This is a quick visual teaser for some archive.org-related work I’m doing with NoTube colleagues, and a collaboration with Kingsley Idehen on navigating it.
In NoTube we are trying to match people and TV content by using rich linked data representations of both. I love Archive.org and with their help have crawled an experimental subset of the video-related metadata for the Archive. I’ve also used a couple of other sources; Sean P. Aune’s list of 40 great movies, and the Wikipedia page listing US public domain films. I fixed, merged and scraped until I had a reasonable sample dataset for testing.
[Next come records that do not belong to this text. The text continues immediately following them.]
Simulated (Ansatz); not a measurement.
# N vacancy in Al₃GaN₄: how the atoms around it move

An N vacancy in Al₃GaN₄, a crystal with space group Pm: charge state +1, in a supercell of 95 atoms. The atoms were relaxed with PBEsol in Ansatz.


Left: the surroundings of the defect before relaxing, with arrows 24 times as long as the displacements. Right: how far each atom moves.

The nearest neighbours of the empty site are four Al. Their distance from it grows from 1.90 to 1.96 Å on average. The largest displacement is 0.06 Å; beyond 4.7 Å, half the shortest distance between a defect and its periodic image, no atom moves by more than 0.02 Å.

I wanted to test the Microsoft Pivot Viewer (a Silverlight control), and since OpenLink’s Virtuoso package now has built-in support, I got talking with Kingsley and we ended up with the following demo. Since not everyone has Silverlight, and this is just a rough prototype that may be offline, I’ve made a few screenshots. The real thing is very visual, with animated zooms and transitions, but screenshots give the basic idea.
Notes: the core dataset for now is just links between archive.org entries and Wikipedia/dbpedia pages. In NoTube we’ll also try Lupedia, Zemanta, Reuter’s OpenCalais services on the Archive.org descriptions to see if they suggest other useful links and categories, as well as any other enrichment sources (delicious tags, machine learning) we can find. There is also more metadata from the Archive that we should also be using.
This simple preview simply shows how one extra fact per Archived item creates new opportunities for navigation, discovery and understanding. Note that the UI is in no way tuned to be TV, video or archive specific; rather it just lets you explore a group of items by their ‘facets’ or common properties. It also reveals that wiki data is rather chaotic, however some fields (release date, runtime, director, star etc.) are reliably present. And of course, since the data is from Wikipedia, users can always fix the data.
You often hear Linked Data enthusiasts talk about data “silos”, and the need to interconnect them. All that means here, is that when collections are linked, then improvements to information on one side of the link bring improvements automatically to the other. When a Wikipedia page about a director, actor or movie is improved, it now also improves our means of navigating Archive.org’s wonderful collection. And when someone contributes new video or new HTML5-powered players to the Archive, they’re also enriching the Encyclopedia too.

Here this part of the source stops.